Art Principles and History

Art Fundamentals

What is the difference between engraving and etching?

Both engraving and etching are forms of intaglio printmaking. To make an engraving, an artist uses a sharp, pointed tool called a burin to cut lines into a metal plate. This is called incising. The metal plate is then inked, and the ink is forced into the grooves made by the burin. The plate can then be pressed. Drypoint is similar to engraving, though a needle is used rather than a burin.

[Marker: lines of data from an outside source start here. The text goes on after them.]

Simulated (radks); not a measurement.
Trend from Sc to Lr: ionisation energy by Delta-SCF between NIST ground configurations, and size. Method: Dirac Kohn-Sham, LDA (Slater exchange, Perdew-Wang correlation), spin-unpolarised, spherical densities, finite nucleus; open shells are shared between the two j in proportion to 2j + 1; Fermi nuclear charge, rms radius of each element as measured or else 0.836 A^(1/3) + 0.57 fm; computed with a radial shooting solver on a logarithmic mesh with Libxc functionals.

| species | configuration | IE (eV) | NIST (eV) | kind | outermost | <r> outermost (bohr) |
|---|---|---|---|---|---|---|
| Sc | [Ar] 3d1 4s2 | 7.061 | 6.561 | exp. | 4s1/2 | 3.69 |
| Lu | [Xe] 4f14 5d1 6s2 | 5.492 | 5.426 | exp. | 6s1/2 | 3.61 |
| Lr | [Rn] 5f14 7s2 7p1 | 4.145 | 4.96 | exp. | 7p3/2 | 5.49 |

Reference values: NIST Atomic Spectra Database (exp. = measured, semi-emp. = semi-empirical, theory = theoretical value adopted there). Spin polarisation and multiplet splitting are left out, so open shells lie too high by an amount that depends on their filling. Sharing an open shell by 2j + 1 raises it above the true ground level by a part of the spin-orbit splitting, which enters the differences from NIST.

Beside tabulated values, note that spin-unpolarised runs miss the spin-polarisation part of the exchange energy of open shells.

Etching is slightly different. To make an etching, an artist covers a metal plate with an acid-resistant layer of ground. Rather than carve directly into the plate, the artist draws into the ground, revealing small areas of exposed metal underneath. The plate is then submerged into an acid bath. The acid eats away at the exposed metal, creating grooved lines in the shape of the drawn image. The longer the plate remains in the acid, the deeper the grooves will be and the more ink they will hold. Now that the metal plate bears the artist’s image, it can be pressed and the image can be transferred to paper. Aquatint is a form of etching that allows the artist to create different areas of tone or value. Developed in the eighteenth century, aquatint involves heating a layer of rosin on a metal plate before placing it in the acid bath. Acid-resistant varnish is used to create areas of white on the final printed image.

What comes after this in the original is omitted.